I'm currently attempting to solve the following problem:
Given the function $f$ defined on the interval $(0, \pi)$ by $f(x) = \cos{2x}$, find the $2\pi$-periodic, even extension of $f$ and compute the cosine Fourier series of $f$.
However, I seem to be having difficulty obtaining a reasonable result for this problem. Here's what I tried.

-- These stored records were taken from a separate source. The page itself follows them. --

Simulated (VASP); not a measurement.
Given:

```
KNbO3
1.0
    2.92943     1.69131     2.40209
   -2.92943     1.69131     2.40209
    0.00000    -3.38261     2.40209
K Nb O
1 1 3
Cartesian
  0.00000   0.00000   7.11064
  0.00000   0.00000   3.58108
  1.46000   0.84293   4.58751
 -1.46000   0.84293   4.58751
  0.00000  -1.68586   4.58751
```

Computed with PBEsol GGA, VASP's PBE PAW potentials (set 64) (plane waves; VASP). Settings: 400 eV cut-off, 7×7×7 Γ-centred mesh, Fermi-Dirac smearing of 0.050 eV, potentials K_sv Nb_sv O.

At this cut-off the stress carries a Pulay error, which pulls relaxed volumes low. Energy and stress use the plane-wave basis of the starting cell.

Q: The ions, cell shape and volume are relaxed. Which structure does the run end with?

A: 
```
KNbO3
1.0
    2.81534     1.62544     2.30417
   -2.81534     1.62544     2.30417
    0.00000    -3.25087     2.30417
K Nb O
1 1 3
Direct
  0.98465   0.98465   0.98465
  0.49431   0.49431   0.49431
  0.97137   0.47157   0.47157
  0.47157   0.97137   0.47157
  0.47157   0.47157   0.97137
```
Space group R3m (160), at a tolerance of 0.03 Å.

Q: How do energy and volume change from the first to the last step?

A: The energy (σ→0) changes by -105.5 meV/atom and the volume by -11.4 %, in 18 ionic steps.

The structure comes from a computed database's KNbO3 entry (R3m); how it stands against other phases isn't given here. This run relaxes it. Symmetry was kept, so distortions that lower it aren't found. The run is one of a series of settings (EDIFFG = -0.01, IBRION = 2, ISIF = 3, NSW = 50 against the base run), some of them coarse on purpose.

I started with the definition of the Fourier series my textbook gave me:
$$ F(x) = \frac{a_0}{2} + \sum_{m=1}^\infty\left(a_m \cos{\frac{m\pi x}{L}} + b_m \sin{\frac{m\pi x}{L}} \right) \\ a_m = \frac{1}{L} \int_{-L}^L f(x) \cos{\frac{m\pi x}{L}} \mathrm{d}x \quad\quad m = 0, 1, 2, \ldots \\ b_m = \frac{1}{\pi} \int_{-L}^L f(x) \sin{\frac{m\pi x}{L}} \mathrm{d}x \quad\quad m = 1, 2, \ldots \\ $$
Because $\cos{2x}$ is already an even function when I extend it to $(-\pi, \pi)$, I felt comfortable just substituting that as $f$ in directly into the given equations, and using $L = \pi$. Furthermore, because $\cos$ is an even function and $\sin$ is an odd function, $b_n$ should result in zero. Because $a_n$ is an even function, I can simplify my integral further, leaving me with the following equation:
$$ F(x) = \frac{a_0}{2} + \sum_{m=1}^\infty\left(a_m \cos{mx} \right) \\ a_m = \frac{2}{\pi} \int_0^\pi \cos{2x} \cos{mx} \,\mathrm{d}x \quad\quad m = 0, 1, 2, \ldots \\ $$
Finding $a_0$ turned out to be easy -- the result was just zero:
$$ a_0 = \frac{2}{\pi} \int_0^\pi \cos{2x} \, \mathrm{d}x \\ a_0 = \frac{2}{\pi} \left[ \frac{1}{2}\sin{2x} \right]_0^\pi \\ a_0 = \frac{1}{\pi} (\sin{2\pi} - \sin{0}) \\ a_0 = 0 \\ $$
However, I had difficulty finding $a_m$. I first tried using one of the product-to-sum trig identities. Specifically, I used $\cos{u}\cos{v} = \frac{1}{2}(\cos{(u-v)} + \cos{(u+v)})$.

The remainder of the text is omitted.